Court voids airstrip ruling
A Coeur d’Alene couple is back to square one with a contested private airstrip following an Idaho Supreme Court decision Thursday.
Chief justice Linda Copple Trout and justices Wayne L. Kidwell, Daniel T. Eismann and Roger S. Burdick voided a May Kootenai County District Court ruling that said Brent and Moura Regan’s airstrip south of Coeur d’Alene was in violation of Kootenai County law. The decision was dismissed because the Regans didn’t attempt to solve the problem outside the courtroom beforehand, giving the court no jurisdiction to hear it.
“The Supreme Court shook its finger at me, at the county’s attorney and at the judge, saying, ‘You guys should have spotted this earlier,’ ” said Regan’s attorney, Harvey Richman.
The Regans own an airstrip on 175 acres in an agricultural suburban zone along Borley Road in a rural area a few miles east of Coeur d’Alene. Brent Regan occasionally used it for personal flights. The airstrip was the site of a plane crash that killed two and injured one in October 2002.
The Kootenai County planning department said the airstrip violated county law and sent a letter in 1999 threatening to sue the Regans if they didn’t stop using the airstrip, appeal the county’s interpretation of the ordinance or apply for an amendment to the ordinance.

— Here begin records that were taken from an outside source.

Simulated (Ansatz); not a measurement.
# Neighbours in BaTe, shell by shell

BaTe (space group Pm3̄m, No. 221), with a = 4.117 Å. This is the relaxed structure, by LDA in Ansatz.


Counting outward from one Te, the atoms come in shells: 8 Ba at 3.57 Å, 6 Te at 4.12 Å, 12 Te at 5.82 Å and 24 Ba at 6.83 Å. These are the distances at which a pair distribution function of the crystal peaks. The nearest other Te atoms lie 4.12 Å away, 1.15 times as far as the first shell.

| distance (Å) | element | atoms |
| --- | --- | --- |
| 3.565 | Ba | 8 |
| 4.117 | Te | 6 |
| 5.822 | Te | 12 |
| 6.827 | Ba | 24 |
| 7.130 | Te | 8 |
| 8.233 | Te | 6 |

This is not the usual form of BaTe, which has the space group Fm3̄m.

Instead, the Regans filed a suit in 2002 for relief against Kootenai County while asking for an interpretation of the ordinance as it applied to their private strip.
The district court ruled against the Regans a year later, prohibiting them from taking off or landing aircraft on their property. They appealed the case to the Idaho Supreme Court.
But justices said the dstrict court should not have heard the case in the first place. In Idaho, people must first try to solve county problems through local administrative appeal processes before challenging administrative acts.
“This issue should have been pursued before the Kootenai County zoning authorities, under the procedures of the County’s administrative appeal ordinance and the Local Land Use Planning Act, and not by the district court through declaratory relief,” the ruling said.
Rand Wichman, building and planning director for the county, said the ruling is what he expected, adding the issue could have been resolved if the Regans carried out suggestions made by the planning department in 1999.
Wichman said Regan filed for a permit a few months ago that would legalize his airstrip, but he requested it not be heard until after the Supreme Court decision.
“I expect that we will be sorting through the issues for some time,” Wichman said.
Richman said the Regans plan to start the administrative procedure once the mandate is handed down in about a month.
“We have to start all over again, and that’s unfortunate,” he said.